IR Dec. 16, 1869 – Iron Intelligence – It is quite probable that some time this Winter or toward Spring the old Mill will be started.
IR Nov. 26, 1885 – Iron News. – Every iron firm in this county is, at present, employing men and paying wages, except perhaps one, the Old Mill Co., but they have rented their furnace to a company that is paying wages.
IR July 9, 1891 – John Edwards has completed his examination of the Old Mill with a view of ascertaining what it would cost to put it in proper shape to run.He left last Monday, in response to a telegram to meet Mr. Hawkins, the owner of the mill, in New York. Mr. Edwards’ estimate is such that it may be considered favorable to the project of starting the mill.
IR Jan. 28, 1892 – Progess of Work. – The transformation of the “old mill” into the modern manufactory of the Eagle Iron & Steel Company, moves actively along……
IR Mar. 10, 1892 – F. C. Tomlinson has resigned his position as Teller in the Second National Bank and has accepted the position of Secretary of the Eagle Iron and Steel Company.Mr. George Roetting takes Mr. Tomlinson’s place in the bank.
IR Mar. 10, 1892 – H. A. Marting is in Cincinnati and Louisville in the interest of the Eagle Mill.
IR Mar. 31, 1892 – D. R. Wolfe left for St. Louis, last Saturday, after a pleasant stay here for a week.He will be the St. Louis agent for the Eagle Iron Co.
IR Apr. 7, 1892 – The Eagle mills are very busy in getting ready to start up and will raise steam and try their machinery sometime this week.It is now fully expected that a part of the mill will be on next week.
IR Apr. 14, 1892 – Steam was raised in the Eagle mills last Friday, and at noon the old familiar whistle sounded for the first time at the Eagle mills.Mr. Marting says that the machinery works charmingly, and that their mills and furnaces are nearly ready to start up, that they have orders six months ahead, and are refusing orders.
IR Apr. 14, 1892 – Eagle Mill. – Two of the furnaces at the old mill (Eagle Mill) were started on Tuesday morning.These furnaces are No.’s 2 and 3 and in charge of Joseph Smith and Samuel Talbott. The several furnaces about the mill are numbered from 1 upward, and last Saturday there was a drawing for the furnaces and in which much interest was taken. There are 15 furnaces all told. The other 13 ceased to start until some grate bars are made for them and the two furnaces that went into operation Tuesday are producing the iron from which these bars are to be made. As soon as the arrangements can be made the other furnaces will go on, and it is confidently expected that by May 1st all the mill will be running in every department. There are good prospects for the mill and business is very fair, though the prices are not as good as the company had hoped for. It is estimated that the mill in all the various departments will turn out about 100 tons of iron per day. About two-fifths of this amount will be the out-put of the 15 furnaces and the remaining three-fifths will be supplied with steel from the Ashland steel plant, from whence three hundred tons have been purchased.
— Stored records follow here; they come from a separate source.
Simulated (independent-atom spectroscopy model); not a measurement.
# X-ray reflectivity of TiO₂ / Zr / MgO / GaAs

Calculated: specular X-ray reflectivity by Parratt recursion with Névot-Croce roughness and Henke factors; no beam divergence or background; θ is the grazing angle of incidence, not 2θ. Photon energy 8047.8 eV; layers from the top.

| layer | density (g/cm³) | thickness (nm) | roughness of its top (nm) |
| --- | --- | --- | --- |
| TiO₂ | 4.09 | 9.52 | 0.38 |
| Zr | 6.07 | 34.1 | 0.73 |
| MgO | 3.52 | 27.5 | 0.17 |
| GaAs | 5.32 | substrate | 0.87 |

IR May 12, 1892 – Eagle mill tried some sheet iron, yesterday, but broke a small casting, and had to stop to get a stronger one.
IR May 12, 1892 – The first shipment of the Eagle Mill’s product was a consignment of two car loads of her iron to the Ensign works at Huntington, W. Va., last Saturday.
IR May 19, 1892 – The Eagle mill will have to put in new foundations for its steel sheet rolls.
IR Mar. 2, 1893 – The Eagle mill is enlarging its warehouse.